Dear Fairy GodFucker,
My friend Molly is the one who coined the term for what you did for me, and you already know it’s “Fairy GodFucker.”
I know you know the story of Cinderella, but there are a few pieces I want to draw out in particular.
The first is that Cinderella wants to go to the ball and meet Prince Charming. That’s her one driving goal– the force that starts the story. Her desire. But there are external factors that keep her from achieving her goal. So the Fairy Godmother comes in and takes care of those things so Cinderella can go to the ball, meet the prince, and go about the next stage of achieving that larger goal of living happily ever after.
There’s a very masculine and male 21st century embodiment to this archetypal story– and that’s the Fairy GodFucker.
At this stage in my life, I’m 41, and I’m grieving the end of a 4 year relationship with a man I really hoped, rather desperately,would be my forever partner.
I really want to be married. I really want to create lasting love with a partner. You said to me, the second night at the bar, something along the lines of this: you are selective, discerning, picky. You flirt with everyone, you enjoy seduction, but you don’t finish every night the way we did– with you coming inside me. “I mean that as a compliment,” you said, and you looked right into my eyes. And you said this– that it was nice to be with an equal. I’ve never had anyone articulate that before, but it’s how I’ve felt for years.
The other night, my mom said to me that she hopes I find a lovely man to love me, and then she paused, and said, “What I really hope is that maybe he will find you” . . . that maybe I wouldn’t have to work so hard this time around. I’ve always worked so HARD to meet men.
Anyway.
And this is all to say that I feel like Cinderella– looking for my prince, and I feel constrained by the external conditions– my job and how much I make and my age. All these things make it hard for me to imagine living happily ever after.
I didn’t feel like the “After Fairy Godmother” Cinderella. I felt like the “Before Fairy Godmother” Cinderella– exhausted from scrubbing the fireplace and wearing rags for clothes and feeling overworked and tired and unattractive.
And then you came in and for two really magical nights– I felt like a princess. Like when I said I was thirsty and you brought me a glass of water. Such a simple act . . . but you did it with such solicitous care. And when I couldn’t figure out how to use the shower you stopped getting ready to leave for work and helped me– then made sure that the shower curtain was arranged so as not to flood the bathroom floor. When I sat next to you at the bar on the second night, you urged me to order something besides soda water with no ice and lime (I was still recovering from the previous night’s drinking). “A dessert?” you asked, and I was so touched.

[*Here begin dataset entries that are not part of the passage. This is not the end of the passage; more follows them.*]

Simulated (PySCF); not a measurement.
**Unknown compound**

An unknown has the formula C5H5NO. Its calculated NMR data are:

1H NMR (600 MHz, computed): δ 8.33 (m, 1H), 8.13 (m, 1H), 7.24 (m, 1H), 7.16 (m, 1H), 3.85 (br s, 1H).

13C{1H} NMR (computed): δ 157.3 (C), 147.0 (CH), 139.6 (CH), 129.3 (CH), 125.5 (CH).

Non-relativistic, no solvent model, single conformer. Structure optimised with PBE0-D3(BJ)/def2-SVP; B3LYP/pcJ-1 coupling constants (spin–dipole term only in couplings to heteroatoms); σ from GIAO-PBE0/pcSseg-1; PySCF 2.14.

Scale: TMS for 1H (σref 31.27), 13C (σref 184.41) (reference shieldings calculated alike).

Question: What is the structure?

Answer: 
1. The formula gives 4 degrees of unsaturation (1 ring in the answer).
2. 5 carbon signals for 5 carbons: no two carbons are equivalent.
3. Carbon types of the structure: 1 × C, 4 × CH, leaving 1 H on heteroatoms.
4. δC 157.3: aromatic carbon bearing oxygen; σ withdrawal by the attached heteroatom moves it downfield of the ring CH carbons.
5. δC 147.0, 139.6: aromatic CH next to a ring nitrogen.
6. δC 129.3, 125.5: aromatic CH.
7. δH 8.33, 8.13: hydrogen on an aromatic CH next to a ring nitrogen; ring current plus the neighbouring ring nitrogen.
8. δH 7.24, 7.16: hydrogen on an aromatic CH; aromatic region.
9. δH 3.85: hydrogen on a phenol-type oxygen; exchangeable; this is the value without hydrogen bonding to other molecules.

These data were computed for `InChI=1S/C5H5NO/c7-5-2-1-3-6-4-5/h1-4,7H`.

But what feels important for me to say to you is that I heard you when you were clear with me about how you feel right now about commitment, and what I want you to know is that the fairy Godmother and the Prince are not the same entity. I know you’re not MY Prince Charming . . . although you are a prince, and you are very charming. I love that story of you traveling 296 kilometers through a developing country on 5 rupees for the girl you wanted to be your first girlfriend, “and I didn’t even get a kiss!” you said. “Now I could kiss every woman in this bar and it wouldn’t even cost me 90 cents!”
So true.
Even though we had a short-term relationship and in a sense a one night stand . . . it wasn’t a one night stand. At least, it didn’t feel that way to me.
It was super sexual and hot and fun and exciting and short-lived– which I think makes it sexier and hotter. But it was also loving, which is a hard balance to strike with someone you are going to fuck like an unleashed animal (I believe that is how you described it– that you were unprepared by the animal unleashed in me when we were alone in my hotel room) and then never see again.
And while I was unaware at the time that I was, in that primal state, saying, “I love you” over and over again– I know I really meant it. I did love you. I couldn’t have fucked you like that if I didn’t.
So you. You essentially acted like the Fairy Godmother. You came along at just the right time to give me some gifts. Not a literal carriage made out of a pumpkin or glass slippers or a beautiful dress to get to the ball– but our sex took me somewhere I was trying to get by myself and I couldn’t.
You reminded me that Prince Charming is out there and when I meet him, I’ll feel more like the Cinderella who is ready for the ball. Because of you.
So I’m not sure how to end this, except to say that I wanted to get some of these details down that I’ve been pleasurably remembering before I forgot. And I will never forget you. The irony, of course, is that there are some parts of our first night I admittedly don’t remember because I was so drunk– but the overall feelings and excitement and moments of pleasure and delight and joy and satisfaction . . . I won’t forget those.
Maybe our paths will cross again. Maybe they won’t. If they do, I can’t wait to tell you about happily ever after.
So much love,
FSL
PS– The first night, I told you you were a miracle. The single-serving friend was laughing– not at us, but with us– straining to listen while someone else engaged him in conversation. I meant it. You are a miracle.